This in from Carol.
Seward, Alaska Sporadic Bird Report
Thursday, June 8, 2011
Sunrise 4:36 am, sunset 11:18 pm, length of day 18 hours, 42 minutes. Tomorrow will be 2 minutes and 0 seconds longer, an ever-diminishing increase as the sun races to the Summer Solstice.
Weather: "Mostly cloudy with isolated showers" seems to be the default weather forecast for June so far with temperatures in the upper 40s to low 50s interspersed with surprise blue-sky cameo appearances. In contrast to the usual gray skies, greens of every hue dominate the landscape from the ground to the treetops. Mayday trees (aka Bird Cherry) and many shrubs such as red elderberry and high bush cranberry are flowering, starting the process of producing fruit for the birds. Sunny yellow dandelions, the cheerful invasive, are already going to seed, attracting hungry PINE SISKINS.

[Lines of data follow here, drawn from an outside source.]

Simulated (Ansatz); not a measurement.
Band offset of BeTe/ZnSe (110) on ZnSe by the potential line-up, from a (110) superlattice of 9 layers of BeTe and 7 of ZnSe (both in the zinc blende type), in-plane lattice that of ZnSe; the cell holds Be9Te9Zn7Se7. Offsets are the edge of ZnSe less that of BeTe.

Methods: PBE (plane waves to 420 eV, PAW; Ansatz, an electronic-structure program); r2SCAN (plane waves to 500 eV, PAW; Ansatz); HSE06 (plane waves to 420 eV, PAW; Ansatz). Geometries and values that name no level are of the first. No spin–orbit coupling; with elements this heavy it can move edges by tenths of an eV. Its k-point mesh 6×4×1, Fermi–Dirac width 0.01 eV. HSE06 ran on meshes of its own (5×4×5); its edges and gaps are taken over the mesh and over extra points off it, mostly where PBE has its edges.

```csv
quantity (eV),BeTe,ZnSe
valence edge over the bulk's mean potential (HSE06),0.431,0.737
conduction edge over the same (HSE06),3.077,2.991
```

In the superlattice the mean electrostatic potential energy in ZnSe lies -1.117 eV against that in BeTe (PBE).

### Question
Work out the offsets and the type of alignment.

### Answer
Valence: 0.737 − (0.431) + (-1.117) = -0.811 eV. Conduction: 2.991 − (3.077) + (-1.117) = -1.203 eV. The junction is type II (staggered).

June 7th: The STELLER'S JAY babies are still in the nest, quiet as rocks until the dog barked and then they all sounded off, begging loudly. CHESTNUT-BACKED CHICKADEES gleaned insects that were busily chewing holes in the new leaves, for their nestlings. Ava reported HAIRY WOODPECKER dads bringing their first fledged babies to visit her feeders. As each baby subsequently fledges, he will introduce it to her suet feeders while mom attends to the nestlings. A VIOLET-GREEN SWALLOW peeked out of a nest box. DOWNY WOODPECKERS, SONG SPARROW pair, BLACK-CAPPED CHICKADEES, PINE GROSBEAKS, and a bright VARIED THRUSH visited while I watched. A curious PINE SISKIN tried to land on my slippery camera while many others squabbled over the Niger seed sock. A dazzling RUFOUS HUMMINGBIRD male zoomed into the yard, but did not linger.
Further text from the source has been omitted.